Some people joined Te Whāngai to learn new skills.
Tamati had been in the programme for about two months.
"As I've come here every single day, I just start learning more and more -- about how to pot, different species of plants, what they do when you plant them in the wild, how they help the environment."
Tamati hoped to use the knowledge to help his iwi, Ngāti Te Ata, set up their own nursery.
Te Whāngai's welcoming atmosphere kept him coming back every morning, he said.
"Everyone's really bubbly, they've got good personalities... It's just like another family. We all just come together every day and get the job done."
Others got a sense of achievement from earning an income.
Cassius had been with Te Whāngai for about six years and had been on the benefit for about 25 years prior to that.
"My missus said it was time for me to go to work. She used to work here, so she said it would be a good place for me to socialise and get a bit more education about trees.

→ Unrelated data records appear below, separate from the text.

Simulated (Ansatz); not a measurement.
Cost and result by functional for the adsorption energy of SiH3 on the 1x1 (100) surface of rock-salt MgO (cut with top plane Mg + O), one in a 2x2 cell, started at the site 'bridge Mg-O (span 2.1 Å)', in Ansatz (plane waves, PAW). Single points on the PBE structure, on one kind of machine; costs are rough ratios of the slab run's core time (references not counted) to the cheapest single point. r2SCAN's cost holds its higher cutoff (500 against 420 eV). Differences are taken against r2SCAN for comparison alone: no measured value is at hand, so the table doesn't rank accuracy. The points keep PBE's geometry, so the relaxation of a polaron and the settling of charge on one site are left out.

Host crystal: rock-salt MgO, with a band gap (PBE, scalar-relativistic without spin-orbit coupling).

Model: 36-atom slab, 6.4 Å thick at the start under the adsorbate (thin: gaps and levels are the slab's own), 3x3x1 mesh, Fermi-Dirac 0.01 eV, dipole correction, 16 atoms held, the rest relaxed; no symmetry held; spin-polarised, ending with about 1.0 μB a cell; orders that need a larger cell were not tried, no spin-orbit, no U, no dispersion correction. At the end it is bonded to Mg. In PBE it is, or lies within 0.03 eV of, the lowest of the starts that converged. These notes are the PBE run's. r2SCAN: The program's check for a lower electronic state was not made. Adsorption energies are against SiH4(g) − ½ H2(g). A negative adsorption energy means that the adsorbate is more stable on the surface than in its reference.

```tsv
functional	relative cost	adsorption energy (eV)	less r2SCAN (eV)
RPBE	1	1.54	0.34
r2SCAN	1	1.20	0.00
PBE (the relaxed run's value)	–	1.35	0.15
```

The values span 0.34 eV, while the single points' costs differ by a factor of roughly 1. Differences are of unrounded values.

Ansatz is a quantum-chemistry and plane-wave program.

"She's passed on now, so I'm carrying it on for her."
Te Whāngai had helped Cassius to get Level 1 and 2 qualifications and foster a passion for the environment.
"The more trees I plant, the more will be here for my great-great-grandchildren, and that's what it's about."
The Trust accepted anyone who walked up the driveway, including referrals from the police.
It currently employed 15 young people who had either committed offences or who the police had identified as being at risk of offending.
Liam returned to Te Whāngai after spending time in prison.
"Being inside, being locked up, I was stressing out because I thought to myself, 'Will I still have my job to come back to when I get out? Will the people who were supporting me still be here for me?'"
But he said Te Whāngai stayed connected and let him know he would still have a place once he got out.
"To come out of prison straight back into mahi has been really healthy for me and my mindset, physically and mentally, because I'm not at home thinking about the crime I did or reoffending, and it gives me a chance to make up for what I did wrong."
Dalton said while National's boot camp proposal might appeal to people in search of quick responses to crime, it was unrealistic to expect 100 percent success from hard-line policies.
According to the Ministry of Justice, about 70 per cent of people were reconvicted within two years of release from prison.
It was for that reason that Te Whāngai's had an open-door policy.
"You leave your past at the gate, and it's about a second chance, or for some people, their first opportunity," Dalton said.
After the trust's pilot programme, 73 percent of its high-risk recidivist youth offenders did not go on to reoffend, whereas a study into 11 Christchurch-based military-style camps found just 14 percent of participants did not reoffend.
"Boot camps are a great option for some youth that haven't experienced discipline or who have a huge need in their lives.
"But you can't just do the boot camp and then let them go back to the environment that they've been in previously."
Over the last 16 years, Te Whāngai had helped more than 800 trainees into work, and currently employed a team of 75.
In the Queen's Birthday and Platinum Jubilee Honours List, Dalton was recognised with the Order of Merit.
And in 2016 Te Whāngai Trust won the Green Ribbon Award for environmental achievements.
But that praise had not translated into a steady stream of funding which Dalton said was necessary to keep the business sustainable and scale it to other communities where there was a need.
"Our people are our profit," Dalton said.
"Every life that we can turn around, every whānau that we can turn around to create a positive future for New Zealand is our profit."
Te Whāngai was waiting to learn the outcome of an application for He Poutama Rangatahi funding under the government's Better Pathways programme.
The fund was established to support organisations that helped young people get into training and work.